The flood of new worlds at the outskirts of our solar system is exactly what led to Pluto’s demotion. There are at least four would-be planets out there in the farthest reaches of the solar system, and more are likely hiding in the crowded Kuiper belt. Scientists still can’t entirely agree on what to do with this hodgepodge of small, icy worlds.

The New Horizons spacecraft’s flyby of Pluto on July 14 is making the former planet come alive. High-resolution images have put a face on this once-mysterious world. We’ve probed its atmosphere and imaged its moons for the first time. Icy peaks rivaling the Rocky and Appalachian Mountains slice through its lower atmosphere, and nitrogen glaciers have carved up its surface sometime in recent geological history. “What else would you call it besides a planet?” says New Horizons mission leader Alan Stern.

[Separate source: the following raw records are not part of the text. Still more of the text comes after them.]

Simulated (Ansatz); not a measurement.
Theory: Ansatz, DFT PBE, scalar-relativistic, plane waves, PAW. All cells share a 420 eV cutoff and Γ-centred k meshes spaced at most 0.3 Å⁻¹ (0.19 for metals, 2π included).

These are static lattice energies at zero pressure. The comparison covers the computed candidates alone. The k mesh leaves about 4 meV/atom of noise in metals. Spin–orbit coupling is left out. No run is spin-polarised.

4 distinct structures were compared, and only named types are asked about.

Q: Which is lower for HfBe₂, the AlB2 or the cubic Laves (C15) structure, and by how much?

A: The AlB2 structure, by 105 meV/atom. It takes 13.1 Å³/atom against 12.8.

Pluto's surface is covered by young, icy mountains

Defying the International Astronomical Union (IAU), which names objects in space and redefined Pluto’s status in 2006, Stern and his colleagues have been calling Pluto a planet during NASA’s televised events. This Pluto pandering does a disservice to the public, says Brown. “As an educator, I would like people to understand what our real solar system is like, not a cartoon of it. Calling Pluto a planet is like a cartoon solar system all over again.”

If this feels like déjà vu, it’s because the Pluto flyby has predictably revived a bitter debate about how best to define a planet.

Size Matters

On one side of the debate you have scientists who say size matters. According to the IAU, a “planet” is an object that a) orbits the Sun; b) has enough gravity to be round; and c) is large enough to clear its orbit of debris.

Since Pluto inhabits the crowded Kuiper belt, it fails in the third category. So do Eris, Haumea, Makemake, and Ceres. Instead of letting the solar system become too crowded, the 2006 IAU definition excludes these runts.

Earth Vs. Pluto

“People who call Pluto a planet think of it as a large object in the solar system,” says Brown. “It’s not even as big as the moon. If you’d arrived from another solar system, you’d immediately notice 8 really big bodies and a ton of little bodies in between,” says Mike Brown.

And, even though Pluto has moons, an atmosphere, and a dynamic surface, the scientists on this side of the debate argue that those things aren’t enough to qualify Pluto as a planet. Most of the solar system’s largest bodies have seen geological activity in their past. Even comets can have atmospheres and complex surfaces, says planetary scientist Carolyn Porco, and asteroids can have moons. Geological characteristics are not even a part of the IAU’s definition.

Size Doesn’t Matter

Some planetary scientists, such as New Horizons’ Alan Stern and the Dawn mission’s Mark Sykes, aren’t buying the “size matters” argument. They think that any object that orbits the sun and has enough gravity to pull itself into a spherical shape should be called a planet. “When they get that size, that’s when geology turns on,” Sykes told Popular Science during an interview in January.

Scientists on this side of the debate don’t like the IAU’s definition since it depends on a world’s neighborhood instead of its intrinsic properties. If Earth were placed in Pluto’s position, it wouldn’t clear its orbit either, says Stern.

And although Earth’s diameter is five times larger than Pluto’s and that may seem like a big difference, Saturn and Jupiter are 9.5 and 11 times the size of Earth, respectively. Going off of just size alone, the line that separates real planets from minor planets could easily be drawn to exclude Earth.

Earth compare to sun and other plantes

The IAU’s definition is also only applicable to our solar system. For the planets that orbit other suns, the IAU will come out with a separate definition—an interesting choice for an organization whose goal is to standardize conventions and ensure consistency.

Scientists now estimate that there are billions of these exo-worlds in our galaxy–that planets are not nearly as special as we once thought. Maybe it’s time to extend that philosophy to our own solar system.

Will Pluto Ever Be Reinstated?

After Ceres was discovered in 1801, it was considered a planet for a few glorious decades. Then, as astronomers discovered more and more objects in Ceres’ neighborhood, the little planet was reclassified. More than 150 years later, Ceres remains the largest object in the Asteroid Belt, but a mere dwarf planet. Similarly, Pluto may have to settle for its title of “King of the Kuiper Belt.”

The IAU has given no indication that it plans to change its definition of planet. Meanwhile, planetary scientists will likely just go ahead and continue to call Pluto a planet. “Nobody has changed their minds,” says Brown, “it’s just that people have gotten louder.”